5 The point is a short one. Each applicant is a "self-insurer" as defined by the Act, s 3; ie each is an employer generally exempt under the Workers' Compensation and Rehabilitation Act 1981 (WA), s 164 from the obligation to insure pursuant to that Act against its potential liability to pay compensation for what may be described as industrial disabilities.
(Page 6)

6 The Act, s 5 provides for the respondent to establish a fund known as the Employers' Indemnity Supplementation Fund. The basic sources of moneys in the fund are surcharges required to be paid by insured employers and by self-insurers. The purpose of the Fund is to provide money to pay claims by workers for compensation or at common law where the employer is insured but the insurer for one reason or another is unable to indemnify the employer and so meet the worker's claim.

7 The obligation of self-insurers to contribute to the Fund is set out in s 16(1) and (2), although there are other statutory obligations. These provisions are as follows:


    "(1) A self-insurer shall pay to the Commission —
    (a) in the case of an employer who becomes a self-insurer before or on the commencement of a surcharge period, within one month after that commencement; or

    (b) in the case of an employer who becomes a self-insurer during a surcharge period, within one month after becoming a self-insurer,


      and thereafter once in each succeeding period of 12 months any of which is during a surcharge period an amount assessed by the Commission on the advice of the Committee.

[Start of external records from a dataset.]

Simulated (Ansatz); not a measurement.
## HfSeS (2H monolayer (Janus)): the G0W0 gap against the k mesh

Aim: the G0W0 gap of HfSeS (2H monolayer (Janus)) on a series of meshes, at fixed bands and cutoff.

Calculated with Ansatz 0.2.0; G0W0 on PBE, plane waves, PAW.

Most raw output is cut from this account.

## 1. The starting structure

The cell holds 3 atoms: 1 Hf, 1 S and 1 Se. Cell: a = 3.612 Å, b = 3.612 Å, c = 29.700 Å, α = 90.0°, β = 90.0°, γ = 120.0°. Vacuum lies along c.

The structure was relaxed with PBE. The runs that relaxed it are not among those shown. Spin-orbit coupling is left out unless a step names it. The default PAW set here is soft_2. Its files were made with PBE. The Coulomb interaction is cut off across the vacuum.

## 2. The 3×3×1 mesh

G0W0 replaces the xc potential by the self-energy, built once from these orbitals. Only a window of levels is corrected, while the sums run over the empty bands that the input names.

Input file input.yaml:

      (2) The amount assessed by the Commission under subsection (1) shall be an amount equal to the amount of the surcharge that would have been payable by the self-insurer under this Act in relation to an employer’s policy obtained under section 160 of the Workers’ Compensation and Rehabilitation Act 1981 had he been an employer who was not a self-insurer."

8 It can be seen that the amount to be levied upon each self-insurer is to be assessed by the Commission. The Commission has to make a judgment about that amount and so it is a body whose decisions are liable to be quashed upon the grant of certiorari for jurisdictional error: Craig v South Australia (1995) 184 CLR 163, 175 – 6.

9 Under s 16(1) there is a jurisdictional fact which is a pre-condition to the valid exercise of the Commission's jurisdiction. It must obtain the



(Page 7)
    advice of the Committee, defined by s 3 as the Insurer's Advisory Committee established by s 27(1) of the Act. The purpose is that guided by that expert advice, the Commission will then be able to make its assessment in accordance with the requirements of s 16(2). In other words, it will be able to satisfy itself that the amount to be paid by a self-insurer equals the amount that would have been payable by that employer had it been insured against claims under the Workers' Compensation and Rehabilitation Act.

10 The simple fact in each of these cases is that in neither case did the Commission obtain the advice of the Committee before making its assessment of the amount of the levy to be paid by each applicant. It follows, in our opinion, that each decision was affected by jurisdictional error and had to be quashed. It is not to the point in these proceedings to consider whether the Commission, having taken the advice of the Committee, is bound by it. It is sufficient to understand that the assessment of the proper amount to be paid in terms of s 16(2) is intended at least to be guided by the advice of the Committee which under Pt VI of the Act appears clearly to be a Committee of persons knowledgeable about the relevant aspects of the insurance industry.

11 Ground (a) was made out and in the circumstances it was unnecessary to give any detailed consideration to ground (b), except to say that s 16(2) cannot be satisfied in our view unless the relevant advice of the Committee is received.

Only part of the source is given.